The Truth Squad—From the Civil War to Iwo Jima
Recall the scene from “Gone with the Wind” when an older couple sees the names of their sons listed among the dead following a big Civil War battle? The posting of the dead and wounded in such public places as train stations was common in the Civil War because that’s where the telegraph offices were located. It was one of the more realistic touches in a film that had its share of romantic license. The newspapers picked up their information on casualties that way, or from dispatches from their own correspondents posted with most units.
We learned that some years back when visiting the national archives to try and get information on our Gallagher ancestors, John and James. They were our great grandmother’s younger brothers, and the family history says simply that they died in the Civil War. No dates or battle information has come down. We think they lived near Easton, Pennsylvania, for that is where their sister was married in 1854. Census records show two young Gallagher men with the right names living in an Irish shantytown along the Lehigh River in 1860. Are they our boys? We will likely never know. There were 120 men in the Civil War from Pennsylvania with the names John or James Gallagher.

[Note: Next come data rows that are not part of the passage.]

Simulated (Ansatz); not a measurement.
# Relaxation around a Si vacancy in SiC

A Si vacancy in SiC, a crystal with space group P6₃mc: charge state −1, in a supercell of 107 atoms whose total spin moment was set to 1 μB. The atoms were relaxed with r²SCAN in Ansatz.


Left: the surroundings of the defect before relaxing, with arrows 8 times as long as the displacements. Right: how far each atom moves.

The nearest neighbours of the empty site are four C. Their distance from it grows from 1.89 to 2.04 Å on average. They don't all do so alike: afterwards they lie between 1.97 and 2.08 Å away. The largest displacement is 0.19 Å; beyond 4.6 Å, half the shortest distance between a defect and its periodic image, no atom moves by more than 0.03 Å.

At the archives we discovered that aside from unit records, such as payroll, pension and discharge papers, little information about the average soldier existed. There were no home addresses, next of kin, etc. We asked a worker at the archives how the government notified families when men were killed. He said the government did not. Newspapers, which were with the units in battle, sent that sad information home. Unless a family saved such materials or kept letters from soldiers or their friends, many of those lost in battle were gone with the wind.
But the face of battle has changed.
Witness the recent deaths of a Florida soldier and three comrades in Niger. It led to a controversy over President Trump’s condolence message to the wife of the Florida man. There have been demands for information on the circumstances of his death—looking for someone to blame. The government is right to be cautious in revealing that kind of stuff about what is obviously a sensitive and necessarily guarded anti-terror mission.
The young widow complained that she was not permitted to see her husband’s body. There is a good reason for that. We have previously written about covering a Vietnam funeral when we were able to sit in on the instruction class at Dover Air Force base for soldiers assigned to escort bodies home for funerals. The escorts were told that if a body were listed as “non-viewable” it meant exactly that. They were told that there were women in mental institutions because they insisted on seeing a body of a husband or son disfigured beyond recognition. If the family insisted on opening the casket, the escorts were told to leave the room.
Such has been the intensity of the focus on the recent deaths that some have wondered if the Florida soldier could have been killed by friendly fire. That stems from the case of former pro football player Pat Tillman who was killed in Afghanistan. It was not initially revealed that he was probably killed by our own troops—as if that is some kind of crime. Hardly. Men have killed comrades in the fog of battle since wars began. A notable case was Gen. Thomas (Stonewall) Jackson, fatally wounded in the dark by a Confederate sentry during the battle of Chancellorsville in 1863. Such friendly fire deaths are rarely documented, and sometimes it takes years. In a case in our family, it was about 70 years before we learned that our cousin, Lt. Thomas McCormick, a Navy pilot who died at Iwo Jima in 1945, was likely such a victim.
We learned that in the strangest way. As far as we know, Tommy’s mother in Atlantic City (his parents were separated) received only the usual “missing in action” telegram. We don’t think his commanding officer, or any friend, ever contacted her with more information, which usually happened in World War II. Tommy flew the OS2U Kingfisher, a floatplane launched by catapult from the battleship Tennessee. His job was to fly at low altitude to observe fire for the ship’s big guns, which were supporting the Marines’ landing. The ship’s log, which we did not check out until years later, noted that his plane was seen crashing with its tail section missing. There was no explosion in the air or enemy planes that could have shot it down.
A few years ago we contacted Paul Dawson, who runs the U.S.S. Tennessee Museum in Huntsville, Tennessee. To our amazement he knew who Tommy McCormick was and had photos of him in his aircraft (above). It turns out Dawson’s father had been the ship’s photographer, and he saved photos of the handful of pilots on the battleship. He knew them because he sometimes did aerial photos from their planes. Knowing of our interest, Paul Dawson subsequently discovered information that cast light on Tommy McCormick’s last flight.
He discovered an after-battle report marked “confidential,” which human eyes had probably not seen for seven decades. It was secret at the time for obvious reasons, for it told what had gone right and wrong aboard the ship at Iwo Jima.
The report said that a “projectile” had been seen striking Tommy’s aircraft, breaking it in two without exploding. Then, in the closing summary came this revelation: It was possible Tommy’s plane was hit by a large shell from one of our own ships firing at a higher angle than expected. It would have gone through the small plane flying at low altitude without exploding.
From what we know of the military, if the Navy suspected that friendly fire downed the plane, it probably was pretty sure that’s what happened.
Such is the fog of war, even on a clear day in February 1945.